# Kernel/image of a linear transformation

My question is regarding how to find the image point of the following linear transformation when the given point is in $\mathbb{R}^3$ and the transformation matrix is $3 \times 4$? I'm not sure if it makes sense to find the image. Thanks.

Consider the matrix $\textbf{A} = \begin{pmatrix} 2 & -1 & 5& 8\\ 2 & 4 & 0 & 5\\ 1 & 3 & -1 & 4 \end{pmatrix}$.

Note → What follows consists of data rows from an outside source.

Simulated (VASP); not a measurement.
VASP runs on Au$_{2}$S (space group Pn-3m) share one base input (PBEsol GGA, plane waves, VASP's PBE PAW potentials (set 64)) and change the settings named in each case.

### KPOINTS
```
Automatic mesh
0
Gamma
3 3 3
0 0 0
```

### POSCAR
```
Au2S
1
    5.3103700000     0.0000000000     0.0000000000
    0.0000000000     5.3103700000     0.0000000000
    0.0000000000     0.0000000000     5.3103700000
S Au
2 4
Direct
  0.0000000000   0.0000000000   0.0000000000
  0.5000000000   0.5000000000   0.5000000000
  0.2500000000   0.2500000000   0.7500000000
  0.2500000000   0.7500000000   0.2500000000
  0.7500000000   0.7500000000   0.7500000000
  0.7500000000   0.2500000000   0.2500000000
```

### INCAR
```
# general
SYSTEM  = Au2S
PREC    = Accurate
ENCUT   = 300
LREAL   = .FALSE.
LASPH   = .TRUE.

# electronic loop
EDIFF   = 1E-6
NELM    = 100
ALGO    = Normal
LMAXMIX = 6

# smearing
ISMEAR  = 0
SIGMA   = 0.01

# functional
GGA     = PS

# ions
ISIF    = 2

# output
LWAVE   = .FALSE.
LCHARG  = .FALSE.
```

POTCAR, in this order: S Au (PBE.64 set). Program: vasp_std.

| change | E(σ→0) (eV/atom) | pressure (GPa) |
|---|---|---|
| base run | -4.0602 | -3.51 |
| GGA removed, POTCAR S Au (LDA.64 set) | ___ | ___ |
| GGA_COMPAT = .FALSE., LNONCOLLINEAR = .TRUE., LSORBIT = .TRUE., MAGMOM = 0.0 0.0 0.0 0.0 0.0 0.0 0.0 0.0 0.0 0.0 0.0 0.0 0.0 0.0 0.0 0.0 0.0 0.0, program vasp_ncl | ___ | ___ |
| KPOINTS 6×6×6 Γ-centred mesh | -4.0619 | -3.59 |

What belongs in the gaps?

Let $\overline{x}$ denote the column vector $(x_1,x_2,x_3,x_4)^t$. What's the kernel of the linear transformation given by $T(\overline{x}) = \textbf{A} \overline{x}$? What's the image point of $T(3\mathbf{e}_1-2\mathbf{e}_2-\mathbf{e}_3)$?

I've done the kernel bit.

$T(\overline{x} ) = \overline{0} \implies \text{Reff}(\mathbf{A}) \cdot \overline{x} = \begin{pmatrix} 1 & 0 & 2 & 0\\ 0 & 1 & -1 & 0\\ 0 & 0 & 0 & 1 \end{pmatrix} \begin{pmatrix}x_1 \\ x_2 \\ x_3 \\ x_4 \end{pmatrix} = \overline{0} \implies$ $x_1+2x_3 = 0 ,~ x_2-x_3 = 0, ~ x_4 = 0$ so the solution is $x_3(-2,1,1,0)$, which is a line in through the origin in $\mathbb{R}^4$, right?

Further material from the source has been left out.